Xcov 22 Scientific Justification: Feige 48



Principle Investigators: Mike Reed, Steve Kawaler

Abstract


The origin and evolution of the sdB stars remain an intriguing mystery. Evolved, extreme horizontal branch (EHB) stars, they represent an evolutionary stage immediately after the core helium flash of low-mass stars, after substantial mass-loss has occurred. The discovery of pulsations in these stars has opened their innards to asteroseismological analysis of their pulsational properties. Unfortunately, since both radial and non-radial modes have similar frequencies in models of these stars, no star has yet had its modes identified conclusively. The key to mode identification lies in detecting or placing significantly stringent limits on the presence of modes split by stellar rotation. Non-radial modes are affected by stellar rotation; radial modes are not. To date, there are no definitive observations on either the presence, or conspicuous absence, of rotationally-split modes on any pulsating sdB star. Extensive single site observations indicate that Feige 48 has rotationally split modes. However, these modes lie very near the daily alias, which makes it difficult in interpreting the single site data. To determine the true nature of the pulsations of Feige 48 will require WET data.

Justification


Asteroseismology is a technique in which the interior structure of pulsating stars is deduced from their pulsation properties. The pulsation frequencies generally depend very sensitively on the equilibrium stellar structure (ESS). By making ESS models which match the observed pulsation characteristics, we hope to learn details of the inner structure and composition of the star. Asteroseismology has produced spectacular results for the Sun and for numerous pulsating white dwarfs (e.g. Winget et al. 1991, 1994).

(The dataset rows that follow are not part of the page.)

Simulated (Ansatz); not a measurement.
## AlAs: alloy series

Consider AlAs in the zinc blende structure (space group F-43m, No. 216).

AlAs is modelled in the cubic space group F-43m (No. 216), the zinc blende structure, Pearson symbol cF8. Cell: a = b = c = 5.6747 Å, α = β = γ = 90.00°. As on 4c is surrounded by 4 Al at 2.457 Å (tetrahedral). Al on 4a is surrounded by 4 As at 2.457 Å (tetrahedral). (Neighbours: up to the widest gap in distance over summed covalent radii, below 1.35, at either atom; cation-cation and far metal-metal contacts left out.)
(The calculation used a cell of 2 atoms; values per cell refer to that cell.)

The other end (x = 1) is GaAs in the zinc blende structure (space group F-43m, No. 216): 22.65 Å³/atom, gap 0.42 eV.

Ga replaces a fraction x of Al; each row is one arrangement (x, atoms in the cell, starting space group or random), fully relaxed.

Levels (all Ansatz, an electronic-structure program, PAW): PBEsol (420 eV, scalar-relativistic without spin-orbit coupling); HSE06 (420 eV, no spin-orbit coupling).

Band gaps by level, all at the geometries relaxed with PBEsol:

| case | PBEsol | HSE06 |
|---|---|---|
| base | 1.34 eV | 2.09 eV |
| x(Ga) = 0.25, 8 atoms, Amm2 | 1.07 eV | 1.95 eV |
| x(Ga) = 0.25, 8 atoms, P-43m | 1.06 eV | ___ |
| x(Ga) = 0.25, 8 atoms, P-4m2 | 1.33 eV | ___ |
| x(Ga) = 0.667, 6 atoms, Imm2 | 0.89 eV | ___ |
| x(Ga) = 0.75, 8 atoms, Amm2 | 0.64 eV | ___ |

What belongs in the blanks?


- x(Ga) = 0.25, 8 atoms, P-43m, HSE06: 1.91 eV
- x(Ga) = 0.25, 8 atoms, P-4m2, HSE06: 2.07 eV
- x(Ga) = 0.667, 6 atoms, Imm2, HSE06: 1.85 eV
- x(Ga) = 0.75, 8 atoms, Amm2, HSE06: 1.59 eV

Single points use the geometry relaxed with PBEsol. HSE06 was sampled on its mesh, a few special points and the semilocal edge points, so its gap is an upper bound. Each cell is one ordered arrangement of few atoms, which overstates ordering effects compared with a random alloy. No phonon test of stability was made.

Subdwarf B (sdB) stars are extreme horizontal branch stars which are believed to comprise 0.5 solar masses of He (and the usual admixture of metals) with a very thin (less than 2% by mass) layer of H, chemically segregated from the He and heavier elements by settling in the star's large gravitational field. The evolution of the progenitors of these stars is not well understood, relying on unknown mass loss mechanisms on the giant branch to remove almost all the H envelope of the progenitor at the same time as increasing the He core to the mass needed to ignite He burning in the He flash. Fortunately the discovery in the past few years of pulsating sdB stars (the EC14026 stars) (Kilkenny et al. 1997 and its 3 companion papers in the same issue of MNRAS) has opened the prospect of using asteroseismology to examine the interiors of these stars. An example of this approach is the study of the pulsating sdB star PB8783 by O'Donoghue et al. (1998). In the long term, measuring the evolution timescale of the star through pulsation period changes as is being done for several of the variable white dwarfs, will provide the first measurement of the rate of core He burning in any known evolved star.

Feige 48 was discovered to be a pulsator by Koen et al. (1998). Since then, single site data has been obtained every observing season (which is quite long as Feige 48 is quite far north). The best data indicates that Feige 48 pulsates in at least 5 modes and does indeed have (nearly) evenly split modes, at 13 and 26 microhertz. This is unfortunately very close to the daily alias that clutters single site data. Additionally, several of these modes are a daily alias away from those reported in the discovery data (Koen et al, 1998). Feige 48 represents one of the few contrained EC14026 stars, being the object of high resolution Keck spectra (Heber et al. 2000). This places tight constraints on the projected rotation velocity (< 10km/s), limiting any rotational splittings detected.

The goals of the WET Feige 48 observations are to resolve fully the pulsation frequencies present and to identify the quantum numbers of the pulsation modes. We will use this information to model the interior structure of this star and further our understanding of this very interesting class of objects. The WET data should allow us to confirm if any rotationally-split modes exist and find more low-amplitude modes than have been detected in single site data. The more modes there are, the more chance there is of identifying their quantum numbers and the more constraints can be placed on the structure of theoretical models. We have acrued enough observations that we are getting to the limit of where evolutionary changes should be observable in the O-C diagram. Of course to get accurate phases, it is important to have stable, resolved modes. The data acquired during the WET run will greatly aide in this determination.

Heber, U., et al. 2000, A&A363,198
Kilkenny D., et al., 1997, MNRAS, 285, 640
Koen, C., et al. 1998, MNRAS, 300, 1105
Nather, R.E., et al., 1990, ApJ, 361, 209
O'Donoghue D., et al., 1998, MNRAS, 296, 296